🚀 Deploy Your Policy¶
To deploy and evaluate your policy, you need to modify the following three files:
eval.sh
deploy_policy.yml
deploy_policy.py
1. 🔧 deploy_policy.yml
¶
You are free to add any parameters needed in deploy_policy.yml
to specify your model setup (e.g., checkpoint path, model type, architecture details). The entire YAML content will be passed to deploy_policy.py
as usr_args
, which will be available in the get_model()
function.
2. 🖥️ eval.sh
¶
Update the script to pass additional arguments to override default values in deploy_policy.yml
.
#!/bin/bash
policy_name=Your_Policy
task_name=${1}
task_config=${2}
ckpt_setting=${3}
seed=${4}
gpu_id=${5}
# [TODO] Add your custom command-line arguments here
export CUDA_VISIBLE_DEVICES=${gpu_id}
echo -e "\033[33mgpu id (to use): ${gpu_id}\033[0m"

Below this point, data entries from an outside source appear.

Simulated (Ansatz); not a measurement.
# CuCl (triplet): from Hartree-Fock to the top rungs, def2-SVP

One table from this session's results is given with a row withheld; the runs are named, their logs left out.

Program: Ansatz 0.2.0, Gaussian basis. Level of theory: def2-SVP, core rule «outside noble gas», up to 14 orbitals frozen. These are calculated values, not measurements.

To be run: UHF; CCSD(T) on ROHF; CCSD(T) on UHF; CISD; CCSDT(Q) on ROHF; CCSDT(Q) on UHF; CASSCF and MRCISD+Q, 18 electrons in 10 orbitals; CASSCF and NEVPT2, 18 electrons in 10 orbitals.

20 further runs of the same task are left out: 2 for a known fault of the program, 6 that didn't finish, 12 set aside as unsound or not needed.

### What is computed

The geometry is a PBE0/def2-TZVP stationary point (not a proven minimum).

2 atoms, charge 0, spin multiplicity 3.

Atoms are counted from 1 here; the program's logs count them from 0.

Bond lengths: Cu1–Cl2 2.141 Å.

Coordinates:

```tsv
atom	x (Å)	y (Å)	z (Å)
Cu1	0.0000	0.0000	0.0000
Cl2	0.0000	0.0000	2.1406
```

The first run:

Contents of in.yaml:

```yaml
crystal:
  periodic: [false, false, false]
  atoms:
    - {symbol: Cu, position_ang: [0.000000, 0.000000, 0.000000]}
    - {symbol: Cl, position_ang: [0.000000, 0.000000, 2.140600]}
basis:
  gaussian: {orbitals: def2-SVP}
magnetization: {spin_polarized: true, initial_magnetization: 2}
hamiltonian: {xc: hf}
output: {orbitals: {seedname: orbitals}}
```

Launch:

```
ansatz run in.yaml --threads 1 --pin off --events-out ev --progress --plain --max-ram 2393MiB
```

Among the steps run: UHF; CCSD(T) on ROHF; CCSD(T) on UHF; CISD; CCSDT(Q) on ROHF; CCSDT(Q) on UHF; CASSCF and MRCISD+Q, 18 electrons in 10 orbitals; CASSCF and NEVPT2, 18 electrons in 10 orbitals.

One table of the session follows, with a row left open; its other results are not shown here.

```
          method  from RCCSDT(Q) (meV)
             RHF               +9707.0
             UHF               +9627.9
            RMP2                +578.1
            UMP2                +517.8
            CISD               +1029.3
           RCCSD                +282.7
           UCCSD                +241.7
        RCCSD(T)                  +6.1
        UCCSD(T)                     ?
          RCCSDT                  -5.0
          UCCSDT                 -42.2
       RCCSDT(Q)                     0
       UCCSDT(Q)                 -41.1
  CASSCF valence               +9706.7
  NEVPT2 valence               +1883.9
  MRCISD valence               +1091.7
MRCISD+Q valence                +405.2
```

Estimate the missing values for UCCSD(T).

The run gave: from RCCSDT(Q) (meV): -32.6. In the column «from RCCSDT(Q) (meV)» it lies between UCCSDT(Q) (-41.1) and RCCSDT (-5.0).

cd ../.. # move to project root
python script/eval_policy.py --config policy/$policy_name/deploy_policy.yml \
--overrides \
--task_name ${task_name} \
--task_config ${task_config} \
--ckpt_setting ${ckpt_setting} \
--seed ${seed} \
--policy_name ${policy_name}
# [TODO] Add your custom arguments here
3. 🧠 deploy_policy.py
¶
You need to implement the following methods in deploy_policy.py
:
3.1 encode_obs(obs: dict) -> dict
¶
Optional. This function is used to preprocess the raw environment observation (e.g., color channel normalization, reshaping, etc.). If not needed, it can be left unchanged.
3.2 get_model(usr_args: dict) -> Any
¶
Required. This function receives the full configuration from deploy_policy.yml
via usr_args
and must return the initialized model. You can define your own loading logic here, including parsing checkpoints and network parameters.
3.3 eval(env, model, observation, instruction) -> Any
¶
Required. The main evaluation loop. Given the current environment instance, model, and observation (as a dictionary), and a natural language instruction
(string), this function must compute the next action and execute it in the environment.
3.4 update_obs(obs: dict) -> None
¶
Optional. Used to update any internal state of the model or observation buffer. Useful if your model requires a history of frames or a memory-based context.
3.5 get_action(model, obs: dict) -> Any
¶
Optional. Given a model and current observation, return the action to be executed. This is useful if action computation is separated from the evaluation loop.
3.6 reset_model() -> None
¶
Optional but recommended. This function is called before the evaluation of each episode, allowing you to reset model states such as recurrent memory, history buffers, or context encodings.
4. 📌 Notes¶
- The variable
instruction
is a string containing the language command describing the task. You can choose how (or whether) to use it. - Your policy should be compatible with the input/output format expected by the simulator.